What's a Living Trust?
Living trusts enable you to control the distribution of your estate, and
certain trusts may enable you to reduce or avoid many of the taxes
and fees that will be imposed upon your death.

A trust is a legal arrangement under which one person, the trustee,
controls property given by another person, the trustor, for the benefit
of a third person, the beneficiary. When you establish a revocable
living trust, you are allowed to be the trustor, the trustee, and the
beneficiary of that trust.

When you set up a living trust, you transfer ownership of all the
assets you’d like to place in the trust from yourself to the trust.
Legally, you no longer own any of the assets in your trust. Your trust
now owns your assets. But, as the trustee, you maintain complete
control. You can buy or sell as you wish.
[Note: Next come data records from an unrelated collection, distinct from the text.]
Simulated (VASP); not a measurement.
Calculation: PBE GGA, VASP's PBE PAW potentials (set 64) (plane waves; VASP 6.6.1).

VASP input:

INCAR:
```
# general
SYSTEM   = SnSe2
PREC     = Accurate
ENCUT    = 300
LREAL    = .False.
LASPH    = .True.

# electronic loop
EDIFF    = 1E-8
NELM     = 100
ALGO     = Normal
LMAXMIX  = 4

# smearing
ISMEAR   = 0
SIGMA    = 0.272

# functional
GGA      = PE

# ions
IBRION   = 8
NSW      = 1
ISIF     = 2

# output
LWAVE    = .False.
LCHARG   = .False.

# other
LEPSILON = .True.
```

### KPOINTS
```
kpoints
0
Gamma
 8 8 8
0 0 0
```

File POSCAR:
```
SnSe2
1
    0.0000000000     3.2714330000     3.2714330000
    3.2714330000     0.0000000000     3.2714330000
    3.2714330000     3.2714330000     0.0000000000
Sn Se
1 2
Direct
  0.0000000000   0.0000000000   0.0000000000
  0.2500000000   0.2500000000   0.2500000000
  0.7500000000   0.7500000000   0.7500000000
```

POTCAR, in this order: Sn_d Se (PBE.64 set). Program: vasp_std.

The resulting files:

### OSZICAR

Upon your death, assuming that you have transferred all your assets
to the revocable trust, there isn’t anything to probate because the
assets are held in the trust. Therefore, properly established living
trusts completely avoid probate. If you use a living trust, your estate
will be available to your heirs upon your death, without any of the
delays or expensive court proceedings that accompany the probate
process.

The surviving spouse retains full control of his or her trust. He or she
can also receive income from the deceased spouse’s trust and can
even withdraw principal from it when necessary for health, support, or
maintenance.

On the death of the second spouse, the assets of both trusts pass
directly to the heirs, completely avoiding probate.